There are relatively few studies that investigated the use of CFS algorithm in the area of software enhancement effort estimation for both individual and ensemble models. Nevertheless, a number of research studies confirmed the effectiveness of CFS algorithm and ML techniques for software effort estimation [41, 44, 44, 45] .

3 Research process

In this paper, we will extend our previous research methodology [6] by setting up two new models using the CFS algorithm to predict software enhancement maintenance effort. The first model is constructed using four selected regression ML techniques (M5P, LinearSVR, GBRegr, and RFR) separately. While, the second model combines three models (LinearSVR, GBRegr, and RFR) that will construct the stacking ensemble method. Finally, we make a comparison of the estimation accuracy of the two mentioned models. We aim to identify whether the use of the CFS algorithm with the stacking ensemble method improves the performance of the estimation model versus the use of the CFS algorithm with the M5P model.

Fig. 1
figure 1

Research method design

3.1 Data preprocessing

The dataset used for training and testing the estimation model is obtained from the ISBSG Release 12 [18]. The ISBSG dataset is widely used for software project estimation [47]. It includes new, enhanced, and re-develop software projects. It has been extensively reviewed for its applicability to building effort estimation models, including the effects of outliers and missing values [48]. The effort expended on the support activities is reported in person-hours. We selected the data regarding “enhancement” as the “development type” where the “count approach” was the COSMIC Functional size measurement method. In addition, we consider only data with soundness and a high level of integrity (i.e., records having “Data Quality Rating” of “A” or “B”). To exclude trivial projects, the following filters were applied:

  • Normalized work effort (full life cycle effort for project) equal to or greater than 80 person/hours.

  • Development types other than enhancement were excluded.

Table 2 lists the data fields, the corresponding values selected in this study, the discarded values, and the number of projects. After the preprocessing phase, we selected a total of 17 attributes.
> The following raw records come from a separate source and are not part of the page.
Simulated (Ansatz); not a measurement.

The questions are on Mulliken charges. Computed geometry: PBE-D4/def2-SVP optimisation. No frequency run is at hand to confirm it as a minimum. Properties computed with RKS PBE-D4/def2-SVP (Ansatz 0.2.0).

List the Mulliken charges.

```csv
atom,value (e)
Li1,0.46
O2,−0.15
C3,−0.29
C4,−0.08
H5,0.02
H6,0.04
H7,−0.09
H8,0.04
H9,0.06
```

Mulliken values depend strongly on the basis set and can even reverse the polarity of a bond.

Table 2 First selection of data concerning software enhancement projects from the ISBSG dataset

3.2 Constructing estimation models

This section presents a series of experiments to investigate the performance of estimation models with the use of the CFS algorithm. We have constructed two estimation models presented in Fig. 1. The first model constructs four ML techniques (M5P, LinearSVR, GBReg, and RFR) for estimating enhancement effort. The chosen models are trained and tested separately on the ISBSG dataset with relevant features using the CFS algorithm. The second model constructs a stacking ensemble method (that combines LinearSVR, GBRegr, and RFR). For this second model, the meta-model provided via the “final_estimator” argument (LinearSVR) is trained to combine the estimation of the chosen regression ML techniques provided via the “estimators” argument (GBReg, RFR). Each regression model is trained on the ISBSG dataset with relevant features filtered using the CFS algorithm allocated for training. Then the outputs of “estimators” are fed into the ”final_estimator”, which combines each regression estimator model with a weight and delivers the final estimation. For the first set of experiments, the classic approach is to do a simple 70%–30% split. We split data into training and validation/test set. The training set is used to train the model, and the validation/test set is used to validate it on data it has never seen before. The selected ML techniques are trained and tested for various sorts of experiments using features selected from the preprocessing phase. Thereafter, to carry out the experiments, different tools was used. Building the M5P model (tree-based model) has been carried out using Weka softwareFootnote 1. It is widely used for teaching, research, and industrial applications. It contains a plethora of built-in tools for standard machine learning tasks. For the feature selection methods, 10-fold cross validation and validation test estimation of GBRegr, SVR and RFR models were performed using the Google ColaboratoryFootnote 2 python programming. Google Colaboratory known as Google Colab is the current inventory tool [49]. It provides GPU for research to the people who do not have enough resources or cannot afford one. Table 3 lists the selected ML techniques with their corresponding predefined range of parameters values.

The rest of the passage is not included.